Dear developers, I am now testing some cases with PyFR, and I found that some uncoalescing data format could influence the performance of the GPU kernels in PyFR.
For example, in the kernel intcflux, through roofline model, we can find it is a memory bound kernel, and its performance will be mainly influenced by the bandwidth of the GPU. And when I use profiling tools to analyze it, I found its bandwidth efficiency is only about 40% and the during time is about 7ms.
I consider the problem is due to its uncoalescing data format. In kernel intcflux, there are 11 input parameters. In which the parameter *ul_vix, *ur_vix and *gradul_vix are the indexes of the array *ul_v, *ur_v and *gradul_v. The arrays are assembled in to AOSOA format. But when I take out the ul_vix data, I found it is not completely continuous. Such as shown below, there seems to be some numbers loss at the position of the red arrow. The same thing also happens to the *ur_vix and *gradul_vix. This could cause bandwidth waste when the thread try to read data in *ul_v, *ur_v and *gradul_v from cache.
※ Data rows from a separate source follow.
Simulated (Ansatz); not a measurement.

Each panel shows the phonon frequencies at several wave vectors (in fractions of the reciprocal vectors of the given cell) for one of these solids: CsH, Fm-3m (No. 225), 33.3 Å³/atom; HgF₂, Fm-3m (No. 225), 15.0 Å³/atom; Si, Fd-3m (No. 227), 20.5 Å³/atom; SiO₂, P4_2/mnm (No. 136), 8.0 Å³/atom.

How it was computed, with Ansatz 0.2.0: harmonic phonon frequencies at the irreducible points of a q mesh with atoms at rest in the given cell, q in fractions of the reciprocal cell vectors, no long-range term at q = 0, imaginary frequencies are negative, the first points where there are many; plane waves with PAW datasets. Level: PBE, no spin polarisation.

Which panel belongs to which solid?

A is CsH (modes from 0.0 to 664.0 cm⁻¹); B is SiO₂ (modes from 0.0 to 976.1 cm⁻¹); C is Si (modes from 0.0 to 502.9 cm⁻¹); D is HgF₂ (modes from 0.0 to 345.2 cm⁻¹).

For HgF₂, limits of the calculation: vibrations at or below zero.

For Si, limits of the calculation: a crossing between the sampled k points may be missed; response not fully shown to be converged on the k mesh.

Then I generate a continuous index array to do unit test with the kernel. Then the bandwidth efficiency comes to about 80% and the performance is highly improved to 2ms, though the result is obviously wrong.
The same thing also happens to the kernel intconu. I don’t know whether the indexes must should be uncontinuous? If we can make the indexes continuous on AOSOA data format, the performance will be highly improved.